I love the Cypher System. I’ve enjoyed it since I first dug into the first edition rulebook. It presents a truly unique foundation to tell a story at your gaming table. But not everyone wants to create everything from ground zero, so Monte Cook Games started to release a variety of Campaign Settings that opens the door to amazing new worlds. Unmasked brought us the rising of a new breed of superhero stories. Predation blew me away with a collision of futuristic technology in a prehistoric world. Even other publishers flexed their Cypher System muscles with things like Ravendesk Games’ Vurt. I’ve enjoyed everything Cypher that I’ve opened.
Let me perfectly clear here. Gods of the Fall is far from bad. It’s every bit as high quality as everything else I’ve looked at, I just didn’t love it. I don’t have anything specifically critical to say about it, so I’m going to try to look at the setting more generally and in a positive light.
The first half of the book is naturally dedicated to the setting itself. As it is in any rich mythology, Gods are real and ruled over the world. Then Elanehtar, home of the gods, fell. Literally. It shattered into millions of shards (cyphers) and crashed down into the world like a meteor storm. Life in the Afterworld (as it became called) would never be the same. New gods began to arise. Some real, many not. The player characters are destined for divinity, and their adventures will be their legends.
Of all the locations explored in the book, I have to give a mention to The Five Deeps. Picture this: San Fransisco gets destroyed and buried. Years later adventures explore the now-entombed ruins. Below San Fransisco lies the sunken wrecks of a veritable armada of ships dating back to the Gold Rush of the 1800s. That part is actually real (full credit to Scott Sigler’s novel Nocturnal for learnin’ me that), but what if below that there was another layer of buried something even older, and another deeper still, and another. That’s sort of what The Five Deeps is like.
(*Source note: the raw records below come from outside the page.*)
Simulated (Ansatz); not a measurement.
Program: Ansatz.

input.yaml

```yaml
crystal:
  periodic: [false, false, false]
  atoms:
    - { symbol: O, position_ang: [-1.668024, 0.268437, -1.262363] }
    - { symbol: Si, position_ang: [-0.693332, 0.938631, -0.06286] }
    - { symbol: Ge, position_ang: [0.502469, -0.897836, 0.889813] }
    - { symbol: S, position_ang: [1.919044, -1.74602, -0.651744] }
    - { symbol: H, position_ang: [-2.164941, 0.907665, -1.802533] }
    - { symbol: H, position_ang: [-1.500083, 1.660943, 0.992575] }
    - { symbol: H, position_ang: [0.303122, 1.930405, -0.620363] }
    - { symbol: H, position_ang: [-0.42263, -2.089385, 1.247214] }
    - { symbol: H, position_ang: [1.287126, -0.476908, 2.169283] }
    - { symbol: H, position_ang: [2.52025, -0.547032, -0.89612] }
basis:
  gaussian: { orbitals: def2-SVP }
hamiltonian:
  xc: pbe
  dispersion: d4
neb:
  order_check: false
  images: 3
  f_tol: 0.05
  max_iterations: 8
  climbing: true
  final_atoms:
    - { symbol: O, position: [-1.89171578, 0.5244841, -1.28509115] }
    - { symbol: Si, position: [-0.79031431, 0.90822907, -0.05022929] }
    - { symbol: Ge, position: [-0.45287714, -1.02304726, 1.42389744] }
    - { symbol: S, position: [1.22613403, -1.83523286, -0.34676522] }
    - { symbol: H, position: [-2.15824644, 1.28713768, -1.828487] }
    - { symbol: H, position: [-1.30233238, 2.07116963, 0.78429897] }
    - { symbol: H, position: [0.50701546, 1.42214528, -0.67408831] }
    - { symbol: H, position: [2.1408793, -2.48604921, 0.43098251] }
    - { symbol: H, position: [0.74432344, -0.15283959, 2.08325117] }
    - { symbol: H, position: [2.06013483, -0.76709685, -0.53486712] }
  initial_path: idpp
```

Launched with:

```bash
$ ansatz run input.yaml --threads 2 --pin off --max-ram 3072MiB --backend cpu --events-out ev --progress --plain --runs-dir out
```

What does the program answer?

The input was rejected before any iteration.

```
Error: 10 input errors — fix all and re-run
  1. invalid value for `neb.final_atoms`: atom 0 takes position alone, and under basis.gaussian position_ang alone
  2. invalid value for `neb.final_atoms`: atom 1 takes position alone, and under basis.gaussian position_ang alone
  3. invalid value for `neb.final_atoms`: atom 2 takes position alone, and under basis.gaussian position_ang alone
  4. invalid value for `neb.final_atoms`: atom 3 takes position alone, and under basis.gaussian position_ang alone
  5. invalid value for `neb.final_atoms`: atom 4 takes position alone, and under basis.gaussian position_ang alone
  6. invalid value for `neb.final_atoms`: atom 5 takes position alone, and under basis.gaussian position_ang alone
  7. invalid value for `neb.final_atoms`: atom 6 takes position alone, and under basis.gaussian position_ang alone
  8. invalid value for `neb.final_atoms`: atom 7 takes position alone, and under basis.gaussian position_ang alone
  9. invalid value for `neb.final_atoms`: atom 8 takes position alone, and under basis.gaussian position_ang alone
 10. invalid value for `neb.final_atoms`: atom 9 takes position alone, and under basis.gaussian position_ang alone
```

The latter half of the book is the more mechanical stuff, starting with Character Creation. Cypher characters are always built on a specific description format but in Gods of the Fall that has an additional “divinity clause” at the end. So it becomes “I am an [adjective] [noun] who [verbs], god of [dominion]. Depending on the story that the GM wants to tell, they may not want to tell players to add that final statement until well into a campaign. Similarly, the four character types are built from the base Cypher System types: Champion (Warrior-type), Shaper (Adept-type), Destroyer (Explorer-type), and Saviour (Speaker-type). The rest of character creation flows pretty well as any other Cypher character, with the addition of Dominion Abilities that can draw from any pool of points (including bonuses) that a player may have.
The book closes out with a GM’s Tool Kit that includes a selection of NPCs, Monsters, and Cypher Artifacts. There is also a short adventure called Rite of Spring. The monsters range from “traditional” to unique, but the weirdest by far is the Elf Knight. Whatever vision the words Elf Knight just put into your head, toss it out. “The term ‘elf’ is lost to antiquity in the Afterworld” and I’m not even going to try to describe the monstrosity that bears the term in the cavernous Second Deep.
There is a ton of great stuff in this book. Would I choose to set my game here? Probably not. Would I seek out a game in this setting? Also probably not. But there are definitely things here I might draw from in another setting, or even another game. I didn’t love it, but I’m glad I have the book and got to experience it.